When fitting components in natural products where there may be a strong correlation with the total of a given class of compound, it is recommended that you check the correlations. The correlation between the BDMC and total curcuminoids is such that an r²>.7655 is needed for a model to be better than a BDMC average fraction from all data sets used as a scalar of the estimated total curcuminoids. Although the BDMC fit is weaker than the total curcuminoid fit, it easily improves upon this correlation.
Systat PLS NIPALS fits, 5 nm intervals, optimized to 4 factors with a leave one out r² of prediction of 0.9462 (53,840 ppm error). Unscrambler PLS NIPALS fits, processing every nm instead of every 5 nm, 161 wavelengths, fared better, the best prediction with 3 factors and a leave one out r² of prediction of 0.95347 (46,530 ppm error). Unscrambler PCR, again every nm, had the best prediction with 3 principal components and a leave one out r² of prediction of 0.95352 (46,480 ppm error). Although the PLS and PCR models were nearly as good as the direct spectral fit selected above, note that this far simpler 3-coefficient direct spectral fit still outperformed the best 162-coefficient PLS and PCR models.
Direct Spectral Fit of Curcumin
We would expect to fare better with a curcumin component model since there is no coeluting chromatographic component to muddy the waters, and in nearly all turmeric samples, the curcumin has the largest presence within the three principal curcuminoids. Indeed, we see models with very close to the same performance as observed with the total curcuminoids and about the same ambiguity amongst the optimization statistics.
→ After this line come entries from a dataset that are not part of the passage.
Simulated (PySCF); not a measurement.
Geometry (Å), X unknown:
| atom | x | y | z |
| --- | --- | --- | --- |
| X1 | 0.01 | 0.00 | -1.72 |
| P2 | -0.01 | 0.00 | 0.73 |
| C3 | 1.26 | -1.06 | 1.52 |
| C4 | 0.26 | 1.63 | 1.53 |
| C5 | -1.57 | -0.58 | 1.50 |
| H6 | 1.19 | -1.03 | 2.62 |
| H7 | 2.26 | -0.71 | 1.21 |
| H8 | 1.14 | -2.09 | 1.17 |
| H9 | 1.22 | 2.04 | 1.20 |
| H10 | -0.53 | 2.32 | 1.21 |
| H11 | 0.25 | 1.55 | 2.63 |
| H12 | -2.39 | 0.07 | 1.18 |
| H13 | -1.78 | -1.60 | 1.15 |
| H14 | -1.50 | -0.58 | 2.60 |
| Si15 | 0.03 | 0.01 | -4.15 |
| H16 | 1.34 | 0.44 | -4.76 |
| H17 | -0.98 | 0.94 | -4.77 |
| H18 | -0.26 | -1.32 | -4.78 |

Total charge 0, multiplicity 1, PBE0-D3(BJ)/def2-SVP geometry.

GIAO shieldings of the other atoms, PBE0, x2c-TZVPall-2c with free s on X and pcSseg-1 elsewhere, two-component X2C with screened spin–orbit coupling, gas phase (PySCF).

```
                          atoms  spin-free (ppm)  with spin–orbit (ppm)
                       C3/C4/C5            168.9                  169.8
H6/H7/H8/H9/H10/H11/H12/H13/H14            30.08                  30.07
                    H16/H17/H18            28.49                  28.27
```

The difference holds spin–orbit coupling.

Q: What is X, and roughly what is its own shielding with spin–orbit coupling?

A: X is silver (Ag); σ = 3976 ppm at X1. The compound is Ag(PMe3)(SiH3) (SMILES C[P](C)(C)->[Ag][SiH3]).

Fig 21. The performance metrics for the full permutation Curcumin UV-VIS modeling
If we look at the performance metrics in Fig. 21, we once again see the r² and the median and absolute errors at the 6-8 predictors. As before, we favor the BIC and MDL, both of which suggest the optimum to be 3 predictors.
Fig 22. Model plot for 335,405,445 nm three predictor curcumin UV-VIS model
This three predictor curcumin model, Fig. 22, offers a 0.9925 r² of prediction (7,437 ppm error) and a 0.082 average error on curcumin values that can be as high as 8% of the turmeric.
Fig 23. Significance vs WL map for all retained 3-predictor full permutation direct spectral fits of Curcumin data
The wavelength significance map for the best retained 3-predictor models shown in Fig.23 uses a UV WL (it seems almost any will do), and a high visible WL, to estimate the curcumin, and values left of the curcumin central peak to estimate the subtraction of the other curcuminoids.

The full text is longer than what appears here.